Berkeley, CA, where I live, has had a record 570 catalytic converter thefts so far this year, four of which involved gunfire. Thieves pull up late at night, saw off the catalytic converter in about 30 seconds, and drive off. Unless someone tries to stop them, which is where gunfire comes in.
This is a big national trend – rings of thieves have been recently caught with hundreds of millions of dollars worth of the stolen converters, fencing them through a garage in New Jersey.
Why catalytic converters? Because they’re easy to steal and contain precious metals like platinum, palladium, and rhodium. Apparently platinum goes for $8 or $900 per ounce, palladium for $2,200 per ounce, and rhodium over $10,000 per ounce. The primary use globally for all these metals? Making catalytic converters!
Most people probably have no idea what catalytic converters do; they’re lipstick on the pig of the internal combustion engine, high tech greenwashing that made us think gas engines weren’t totally gross all these years (they convert nasty stuff like carbon monoxide, nitrogen oxide and unburnt hydrocarbons into carbon dioxide, water and oxygen).
And they’re expensive: we have about $280 billion locked up in catalytic converter ‘assets’ on our streets ($1,000 per converter times 280 million vehicles on the road in the U.S.).

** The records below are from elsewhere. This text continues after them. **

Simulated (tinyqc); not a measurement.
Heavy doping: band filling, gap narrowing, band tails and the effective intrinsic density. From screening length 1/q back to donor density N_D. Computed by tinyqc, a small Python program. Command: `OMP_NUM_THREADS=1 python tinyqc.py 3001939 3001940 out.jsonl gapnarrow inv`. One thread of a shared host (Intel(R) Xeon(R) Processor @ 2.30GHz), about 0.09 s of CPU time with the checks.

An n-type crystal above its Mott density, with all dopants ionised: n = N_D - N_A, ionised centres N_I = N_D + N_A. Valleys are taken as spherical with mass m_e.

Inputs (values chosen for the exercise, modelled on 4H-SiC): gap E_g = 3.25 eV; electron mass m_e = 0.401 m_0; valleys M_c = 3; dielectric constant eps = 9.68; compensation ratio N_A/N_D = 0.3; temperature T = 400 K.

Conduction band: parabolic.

But do people factor this cost and hassle into the comparison between gas and electric cars? No, because it’s just baked in and we’re numb to it, like oil leaks and oil changes and fluid replacements, radiator problems, etc.
Unless… they steal your catalytic converter one night. You’ll wait weeks or months to drive your car again because of a shortage of replacement converters (which can set you back a couple thousand if you can find one).
Hopefully this won’t happen to you while you’re waiting for supply chain constraints to make electric cars more available (they’re already cheaper than gas cars when you factor in lifetime operating costs).